Turkey is planning to polish its credentials as an international transportation hub by building one of the world’s largest airports in Istanbul, a facility that is intended to serve the growing travel market and also cater to transit traffic, though it will face stiff competition from established airports in the Middle East and Europe.
On May 20 a ceremony was held in Ankara to mark the signing of contracts for what has been touted as the biggest transport infrastructure project in Turkey’s history, a build-operate-transfer development of Istanbul’s third international airport. The tender for the project was won in early May by a consortium of Turkish firms – Limak, Cengiz, Kolin, Ma-Pa and Kalyon – that combined to bid $28.6bn for the right to construct and operate the airport for a 25-year term.
The as-yet-unnamed airport will be located close to the Black Sea coast on the European side of Istanbul, with construction set to begin in mid-2014. When complete in the middle of the next decade, the airport will have four separate terminals and six runways, with a passenger handling capacity of 150m a year. When the first stages open in 2017, the airport will have a 90m-passenger capacity, 30m more than Istanbul’s two existing airports handled last year.
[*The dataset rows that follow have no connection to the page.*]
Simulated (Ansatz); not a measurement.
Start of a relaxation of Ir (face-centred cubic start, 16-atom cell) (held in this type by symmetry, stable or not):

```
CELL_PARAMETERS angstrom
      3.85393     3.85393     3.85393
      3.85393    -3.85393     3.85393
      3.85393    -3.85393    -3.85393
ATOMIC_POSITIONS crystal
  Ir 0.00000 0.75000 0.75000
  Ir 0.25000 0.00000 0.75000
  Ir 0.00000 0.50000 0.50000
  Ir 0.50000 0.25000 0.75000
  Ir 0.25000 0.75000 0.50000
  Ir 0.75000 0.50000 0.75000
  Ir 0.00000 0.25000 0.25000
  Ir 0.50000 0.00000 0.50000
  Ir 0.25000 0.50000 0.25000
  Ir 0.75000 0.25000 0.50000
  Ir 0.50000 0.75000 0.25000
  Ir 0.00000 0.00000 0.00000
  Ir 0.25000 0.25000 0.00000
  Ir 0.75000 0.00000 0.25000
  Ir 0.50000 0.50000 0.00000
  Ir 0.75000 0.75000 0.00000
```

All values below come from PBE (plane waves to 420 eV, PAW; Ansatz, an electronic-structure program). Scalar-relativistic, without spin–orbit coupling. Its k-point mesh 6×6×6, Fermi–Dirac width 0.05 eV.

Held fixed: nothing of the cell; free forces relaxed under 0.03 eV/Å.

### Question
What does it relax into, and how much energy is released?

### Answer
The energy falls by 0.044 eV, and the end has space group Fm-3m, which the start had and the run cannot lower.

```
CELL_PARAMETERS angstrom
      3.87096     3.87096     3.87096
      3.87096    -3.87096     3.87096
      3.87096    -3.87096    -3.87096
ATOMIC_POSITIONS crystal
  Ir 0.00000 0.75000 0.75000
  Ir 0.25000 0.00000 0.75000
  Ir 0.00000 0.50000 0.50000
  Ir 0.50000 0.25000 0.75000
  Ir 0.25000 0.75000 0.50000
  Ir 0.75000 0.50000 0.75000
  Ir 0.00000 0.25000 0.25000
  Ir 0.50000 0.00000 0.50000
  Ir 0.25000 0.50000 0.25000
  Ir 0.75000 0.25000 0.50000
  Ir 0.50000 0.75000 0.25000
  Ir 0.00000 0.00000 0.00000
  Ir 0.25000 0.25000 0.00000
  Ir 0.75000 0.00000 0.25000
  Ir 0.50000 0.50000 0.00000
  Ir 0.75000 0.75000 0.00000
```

The new hub will be the home port for Turkish Airlines (THY), which is in the process of expanding both its fleet and its network of routes. The national carrier, which is 49% state-owned, had almost 40m domestic and international passengers in 2012, a figure it aims to push to 46m this year and to 90m by 2020.
Though the contracts have been signed, there have been some questions over the project, including its financing. Both state officials and consortium members have played down concerns over attracting funding for the project, though a number of other major transport infrastructure developments have been delayed due to bidders struggling to get financial backing.
The high cost of the airport has also raised questions over whether the operators will be able to make a healthy return on their investment. According to a report from the finance house Erste, the consortium will be paying $1.2bn annually over 25 years under its lease agreement. This annual rate is three times the rate that TAV Airports Holding, the terminal operator for Istanbul Ataturk Airport, the city’s main airport, pays as its yearly fee.
For the consortium to maximise returns on its $12.9bn or more investment, the new airport will need to live up to its billing as a premier aviation hub, attracting carriers to use it as a transiting point and as a regional base. These hopes may struggle to get off the ground due to existing competition; Dubai, which has expanded its international airport to the level where it is now one of the largest in terms of passenger movements in the world, serving almost 60m passengers in 2012, has developed as the preferred staging point for airlines on the Asia- or Oceania-to-Europe routes. The emirate is continuing to extend its aviation hub, which will have a passenger capacity of 120m by the end of the decade. By contrast, Istanbul’s main airport, Ataturk International, handled only 45m domestic and overseas travellers in 2012, though some of the run-off was taken by the city’s second airport, Sabiha Gokcen located on the Asian side of the city, which catered to 14.9m passengers in 2012, both local and foreign.
There could be some one-off gains that will boost throughput at the facility, with Turkey a strong candidate to host the 2020 Olympic Games, an event that would bring millions of overseas visitors to the city. According to Hasan Arat, the chairman of the Istanbul 2020 bid, finalising the airport tender was a significant milestone in Istanbul’s history, one that would help solidify the city’s Olympic Games chances.
The business opportunities presented by the new project were quickly recognised by the US Commerce Department, which issued an advisory on May 13 saying the new airport development represented more than $1bn in equipment and service exports for US firms. Key areas identified by the department were full-field architecture, design, engineering, procurement and construction; terminal and ground control radar; fire safety and security systems; energy efficient technologies; and ICT equipment. Undoubtedly, European and Asian suppliers and aviation contractors will be keen to get into the act, while Turkey’s own construction industry is likely to be the main beneficiary of the building component of the project.
With THY as its anchor client, the new airport will be busy, though it may need a strong tail wind if it is to reach the heights its proponents have claimed for it. There will be opportunities aplenty during the construction and development stage of the project, but perhaps the hardest job will be to woo carriers away from existing hubs and to make Istanbul one of their main ports of call.